Mayor-Elect Eric Adams Outlines Reforms For Public Safety, Criminal Justice, And More In Extensive Interview With CBS2's Marcia Kramer
NEW YORK (CBSNewYork) - Mayor-elect Eric Adams is hitting the ground running.
Just hours after his sweeping victory, the city's new chief executive outlined detailed plans to keep the city safe.
Adams also wants to fix Rikers, clean house at the Board of Education, and a whole lot more.
He spoke with CBS2's political reporter Marcia Kramer.
When Kramer spoke with Adams, she reminded him of something Mario Cuomo once said: You campaign in poetry, you govern in prose. And since the campaign is over, it's time for New Yorkers to find out what he's actually going to do when he takes the oath of office on Jan. 1.
Watch: Full Interview With Eric Adams
Facing a huge budget gap, Adams wants to eliminate waste in government. Target one? The bloated Board of Education.
"We need to start asking a real question of 'what do you do? What do you do?'" Adams said. "Make a determination if we are using taxpayer dollars properly."

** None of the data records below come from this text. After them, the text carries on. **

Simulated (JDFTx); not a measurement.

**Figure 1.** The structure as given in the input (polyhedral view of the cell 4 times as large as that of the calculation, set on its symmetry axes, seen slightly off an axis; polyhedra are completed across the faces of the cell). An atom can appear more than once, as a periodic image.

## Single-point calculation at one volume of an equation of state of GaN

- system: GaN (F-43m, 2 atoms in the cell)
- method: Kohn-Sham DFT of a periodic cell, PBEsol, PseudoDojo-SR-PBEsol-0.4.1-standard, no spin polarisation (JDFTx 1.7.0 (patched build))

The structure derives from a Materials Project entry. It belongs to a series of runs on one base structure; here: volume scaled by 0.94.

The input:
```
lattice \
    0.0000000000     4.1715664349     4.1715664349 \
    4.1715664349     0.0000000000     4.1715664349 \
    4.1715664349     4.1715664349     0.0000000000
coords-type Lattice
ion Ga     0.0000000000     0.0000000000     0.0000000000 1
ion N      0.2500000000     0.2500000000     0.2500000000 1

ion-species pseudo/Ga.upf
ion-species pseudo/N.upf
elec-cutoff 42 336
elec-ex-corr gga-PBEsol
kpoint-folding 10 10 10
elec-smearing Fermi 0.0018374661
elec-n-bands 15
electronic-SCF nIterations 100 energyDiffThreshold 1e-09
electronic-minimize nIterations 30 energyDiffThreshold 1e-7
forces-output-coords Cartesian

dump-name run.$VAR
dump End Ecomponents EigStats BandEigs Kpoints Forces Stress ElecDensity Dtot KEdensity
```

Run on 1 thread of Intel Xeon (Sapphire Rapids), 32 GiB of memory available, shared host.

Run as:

Adams is vowing to clean house at the Board of Education, take a real look at the top-heavy bureaucracy created by former Chancellor Richard Carranza in order to make that agency, and all the others he will soon be responsible for, as efficient as possible. He said the DOE doesn't do a good job of educating minority students.
"We're getting an inferior product. That just doesn't make sense. That's a height of dysfunctionality. And that's not going to continue under the administration with Eric Adams," he said.
And he's not going to wait the five years it's going to take to build community jails to fix Rikers.
"These are things we must do right now," he said. "The place is filthy. You don't need to build a new jail to clean the facility. There's no reason for that. It's dog dreary, it reeks of crime."
As for the traffic accidents, pedestrians and cyclists being killed on the streets, the answer he says may be reducing speed limits in some areas.
"Do you think you would further reduce the limits in some areas?" Kramer asked.
"If it's shown, based on DOT and other studies, that we can make the streets safer to prevent vehicle crahes? Yes. I will. I'm open to do what ever is possible to prevent the crashes we are seeing in the city," Adams said.
He has also vowed to restore public safety. Turns out, he has a five point plan:
- Bring back the anti-gun plain clothes unit in the NYPD
- Work with state and federal agencies to stop the flow of guns
- Send crisis management teams to gun hot spots
- Fix bail reform
- Get the DAs to demand that people arrested on gun charges can be incarcerated
"We have to be honest about people who discharge a weapon or carry a gun. They can't be back on the street the next day," Adams said. "Judges should have the discretion that this person is dangerous, that they're going to remain incarcerated until trial, or until they have a suitable bail to make sure they come back to court."
Adams also has a message for the gang members he's met with - gangs responsible for a lot of the street violence.
"January 1, the conversation is over," he said. "You're not going to shoot up my city, and I'm not going to tolerate all that."
What he is going to do for gang members is find a way to make them productive members of society and partner with the business community to create jobs. There will be a centralized job application and job centers to match people looking for work with the jobs that are available.